Compliance with this request would involve the production of literally thousands of
pages of personal and private documents and communications which have nothing
whatsoever to do with the underlying dispute between Plaintiff and Nutrawise.” She
further stated: “Mr. Clifford and I have always believed that our communications on the
private matters detailed above (and other topics) would remain private. We do not share
our private conversations with others outside our immediate family and have never
anticipated that our text messages or emails regarding the details of our personal
relationship, our children, finances, family issues, and other personal information would
ever be subject to discovery in a civil action, or that such private information could
potentially be made a part of a public record by being attached to a motion filed with the
Superior Court.” (She added that “contrary to the erroneous allegations in the [first
amended complaint], the relationship that [she] share[s] with Mr. Clifford was expressly
disclosed to all parties involved and any actual or potential conflict was waived.”)
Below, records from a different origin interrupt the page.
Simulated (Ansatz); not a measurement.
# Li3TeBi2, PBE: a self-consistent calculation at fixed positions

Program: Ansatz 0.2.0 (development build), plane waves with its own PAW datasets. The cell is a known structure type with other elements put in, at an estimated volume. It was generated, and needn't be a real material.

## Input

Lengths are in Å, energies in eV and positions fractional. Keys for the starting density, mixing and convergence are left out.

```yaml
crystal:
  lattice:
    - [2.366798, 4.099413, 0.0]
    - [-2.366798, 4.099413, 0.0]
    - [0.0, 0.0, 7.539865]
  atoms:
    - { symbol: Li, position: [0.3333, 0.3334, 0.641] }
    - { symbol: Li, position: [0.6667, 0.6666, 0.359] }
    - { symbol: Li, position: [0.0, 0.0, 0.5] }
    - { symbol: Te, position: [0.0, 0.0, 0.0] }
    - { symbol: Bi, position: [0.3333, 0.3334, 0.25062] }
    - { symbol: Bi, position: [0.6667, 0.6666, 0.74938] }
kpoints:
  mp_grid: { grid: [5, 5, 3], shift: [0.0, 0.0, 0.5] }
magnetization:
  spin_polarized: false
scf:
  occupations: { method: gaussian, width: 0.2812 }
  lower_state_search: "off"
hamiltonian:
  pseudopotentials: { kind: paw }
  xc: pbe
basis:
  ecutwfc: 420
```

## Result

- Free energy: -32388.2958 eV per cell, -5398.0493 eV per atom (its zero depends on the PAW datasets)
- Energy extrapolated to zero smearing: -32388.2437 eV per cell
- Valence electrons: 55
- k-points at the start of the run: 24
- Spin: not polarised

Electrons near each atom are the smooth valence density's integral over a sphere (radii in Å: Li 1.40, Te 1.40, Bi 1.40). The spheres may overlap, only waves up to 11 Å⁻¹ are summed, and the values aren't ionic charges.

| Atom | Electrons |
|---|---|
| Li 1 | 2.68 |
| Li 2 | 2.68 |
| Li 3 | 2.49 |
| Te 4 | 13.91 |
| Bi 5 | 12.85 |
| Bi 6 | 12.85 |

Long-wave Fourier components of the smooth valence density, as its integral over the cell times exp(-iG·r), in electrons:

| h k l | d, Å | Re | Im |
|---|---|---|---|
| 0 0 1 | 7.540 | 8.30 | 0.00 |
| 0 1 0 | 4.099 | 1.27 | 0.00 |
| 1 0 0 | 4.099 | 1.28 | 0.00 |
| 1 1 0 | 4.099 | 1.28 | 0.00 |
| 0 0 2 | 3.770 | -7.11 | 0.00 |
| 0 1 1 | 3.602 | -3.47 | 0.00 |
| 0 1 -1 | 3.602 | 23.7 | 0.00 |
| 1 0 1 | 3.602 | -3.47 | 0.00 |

                                             8
               At the hearing on the motion to quash, the trial court found the documents
sought by the subpoenas, including private communications, were relevant to the case.
The court stated that petitioners had the option of seeking a protective order for
particularly sensitive information. The court further stated: “But for the court to start
developing categories of communications of that privacy I think would be a difficult
burden on the court at this time to do. [¶] So that’s why I did not impose a subject matter
[limitation].” The court explained that it was trying to “strike a balance” by creating a
“time limitation” as to “how far back . . . you go into these people’s lives as you open
them up.”
               The trial court denied petitioners’ motion to quash the subpoenas but
granted, in part, their request to limit them. The discovery order (as stated in the notice
of ruling) explained: “Specifically, the Court limits Requests Nos. 4, 5, 20 and 21 to only
those matters concerning or relating to Neocell, Nutrawise, Rude or any other matters at
                         [2]
issue in this lawsuit,         and limits Request Nos. 1, 2, 3, 9, 10, 11, 12, 13, and 14, to the
extent these requests seek production of private communications between John Clifford
and Tara Martin, to the three-month period proposed by plaintiff (July, August and
September of 2011). The Court further limits Request No. 19, such that it does not
require third-party witnesses to produce communications protected by the attorney-client
privilege. [¶] Third-parties are required to produce all documents responsive to the
subpoena, as modified above, except for private communications between Martin and
Clifford responsive to requests 1, 2, 3, 9, 10, 11, 12, 13, and 14, within twenty (20) days.
Third-parties shall produce private communications between Martin and Clifford


       2
         Request Nos. 4, 5, 20, and 21 sought the production of communications between
petitioners and Neocell’s customers, Costco Wholesale Corporation and “Sam’s
Club/Wal-Mart” (some capitalization omitted) and between petitioners and any other
person relating to or referencing Costco or Sam’s Club/Wal-Mart. The trial court limited
those requests to communications concerning or relating to Neocell, Nutrawise, or Rude.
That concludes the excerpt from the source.